That bein said: I am a SAHM, and we have had a sit-down dinner exactly once in the two years since kidlet was born. It's a matter of timing--he goes to bed when my husband starts kicking into high gear, so there's NEVER a good time for a meal. I cook most of our food, but I have long since resigned myself to the fact that our dining table is only for guests.
Dean
There's a very interesting article on this topic in today's NY Times (link below). It concludes with this very key point"
"If you have children, and they are in school, and particularly if you work, those evening hours around dinner — plus weekends and holidays — are what you get, if you can get them. That’s your time together, whether your meal is simple or elaborate.
Family dinner isn’t, and shouldn’t be, something to get through. It’s not a way station on the way to some goal. For most of us, sitting with family and friends, whenever and wherever we can, and no matter what’s on the table, is the goal. It ought to be within everyone’s reach."
http://parenting.blogs.nytimes.com/2014/09/11/when-the-problem-is-priorities-dont-blame-cooking/?_php=true&_type=blogs&partner=rss&emc=rss&_r=0
Michael Ruhlman
thanks for the link! nice piece.
Anny
If not for the nights I actually find time for evening meal prep, I think I would melt into a puddle...a stressful mess. I never get home early after my workday, but the kitchen is an anchor for me. It's my place to unwind and transfer my restored energy to those around me. I love to cook and that's my ace. Mealtime, no matter how simple, is at the core, of the family experience. Hopefully it will remain important to enough home cooks to see it in perpetuity.
Michael
Does everyone realize how much cheaper a family can eat if they cook basics and refrigerate or freeze them? I haven't eaten fast food in years, but have seen the prices and honestly can't see how subsistence families can afford not to cook, portion and reheat meals. Makes no sense to me, plus if you can't give your kids much, at least you don't have to kill them with the food you feed them.
former butcher
I grew up in the Ozzie and Harriet, Leave it to Beaver era, when ,most moms were "housewives", like my mother. My friends and I all ate "home cooked meals", and the outcomes could hardly have been more different. I would go to friends' homes and be served food my mother would have tossed in the trashcan. I was brought up to eat whatever was put in front of me on such occasions; and to say it was very good. And when these same friends would eat at our house, the comments were often like"This spaghetti isn't cooked all the way", or "This food is really spicy," or "This is lamb? I guess I don't like lamb". I guess my point is, not every household has the same culinary traditions or standards. Let's not forget that that same era saw the birth of frozen TV Dinners, that took the burden of actually having to cook something off the mother's shoulders. As for nutrition....that something for people in white lab coats to worry about.
Katie
Michael, I love you. *
You are such a balanced voice of reason in an increasingly insane world -- you usually say much of what I'm thinking, but so much more eloquently than I could ever manage! I'm so glad I started reading your blog -- it's so nice to know that there are still normal people out there.
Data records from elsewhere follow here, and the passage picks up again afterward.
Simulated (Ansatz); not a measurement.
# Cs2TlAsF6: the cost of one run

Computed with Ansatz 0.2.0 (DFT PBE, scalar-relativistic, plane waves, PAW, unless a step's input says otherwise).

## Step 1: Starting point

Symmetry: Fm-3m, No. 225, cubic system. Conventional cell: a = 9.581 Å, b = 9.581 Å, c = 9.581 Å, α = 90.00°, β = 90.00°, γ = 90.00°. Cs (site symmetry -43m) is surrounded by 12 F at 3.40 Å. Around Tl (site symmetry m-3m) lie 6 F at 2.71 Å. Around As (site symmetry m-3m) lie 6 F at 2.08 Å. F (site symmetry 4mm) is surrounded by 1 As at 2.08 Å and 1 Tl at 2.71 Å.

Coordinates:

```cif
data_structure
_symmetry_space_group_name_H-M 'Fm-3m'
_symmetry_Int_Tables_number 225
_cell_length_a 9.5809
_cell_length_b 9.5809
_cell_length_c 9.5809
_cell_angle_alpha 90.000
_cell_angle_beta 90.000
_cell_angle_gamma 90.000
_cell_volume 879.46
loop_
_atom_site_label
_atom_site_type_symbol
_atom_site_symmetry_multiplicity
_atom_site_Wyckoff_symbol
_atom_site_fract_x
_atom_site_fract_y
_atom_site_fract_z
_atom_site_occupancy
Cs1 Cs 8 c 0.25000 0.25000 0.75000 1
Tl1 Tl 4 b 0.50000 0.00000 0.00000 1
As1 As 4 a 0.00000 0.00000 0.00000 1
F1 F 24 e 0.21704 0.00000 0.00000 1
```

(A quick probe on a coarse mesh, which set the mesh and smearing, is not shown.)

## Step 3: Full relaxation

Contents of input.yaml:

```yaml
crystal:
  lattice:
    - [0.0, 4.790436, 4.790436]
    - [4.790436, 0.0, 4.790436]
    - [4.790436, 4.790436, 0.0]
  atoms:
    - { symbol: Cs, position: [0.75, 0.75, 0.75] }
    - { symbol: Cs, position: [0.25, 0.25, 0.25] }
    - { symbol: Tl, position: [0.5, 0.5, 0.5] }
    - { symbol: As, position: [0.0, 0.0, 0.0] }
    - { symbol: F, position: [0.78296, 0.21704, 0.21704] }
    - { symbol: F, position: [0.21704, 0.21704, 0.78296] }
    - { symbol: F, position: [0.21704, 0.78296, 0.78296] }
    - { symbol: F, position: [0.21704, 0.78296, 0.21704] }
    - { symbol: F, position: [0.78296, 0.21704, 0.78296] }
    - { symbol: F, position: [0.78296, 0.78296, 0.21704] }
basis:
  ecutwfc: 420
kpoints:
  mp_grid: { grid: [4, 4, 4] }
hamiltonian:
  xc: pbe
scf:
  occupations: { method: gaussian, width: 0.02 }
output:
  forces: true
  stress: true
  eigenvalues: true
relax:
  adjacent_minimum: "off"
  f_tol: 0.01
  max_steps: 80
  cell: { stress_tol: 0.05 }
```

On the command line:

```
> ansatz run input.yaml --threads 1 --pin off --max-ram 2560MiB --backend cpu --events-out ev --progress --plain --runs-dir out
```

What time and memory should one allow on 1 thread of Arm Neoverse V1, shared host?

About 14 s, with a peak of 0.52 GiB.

* (no, Donna doesn't need to be worried -- it's a brotherly thing 🙂 )
Richelle
You are so awesome! I do not believe I have
read through a single thing like that before.
So good to discover someone with a few unique thoughts on this topic.
Really.. thank you for starting this up.
This website is one thing that's needed on the internet, someone with
some originality!
Edward Brumby
I learned to cook when my wife left me along with our three children. I had very little money and had never cooked before. My children told me that they got together to discuss how they might be able to eat. It was during that period that I learned how to make good meals every night with inexpensive ingredients. That was 27 years ago and I still cook every night. My skills are a lot better. But I have continually enjoyed the act of cooking. I went on to college in my late 30's, graduated, then went on to law school. Now my ingredients can be as fresh and expensive as I desire. But whether feeding a family of four on ten dollars a day then, or spending a bundle on a single meal now, the creativity of cooking has remained with me and been a liberating thread throughout my life. I know its not for everybody, and I would hate for someone to feel they have to cook in order to live up to an image being imposed upon them. But cooking at home is not an elite foodie construct, it is an immeasurably rewarding activity that can be, and is, done by people from all walks of life.
Victoria
Yours is a beautiful story.
How lucky your children are to have a father who taught them how to make lemonade out of lemons.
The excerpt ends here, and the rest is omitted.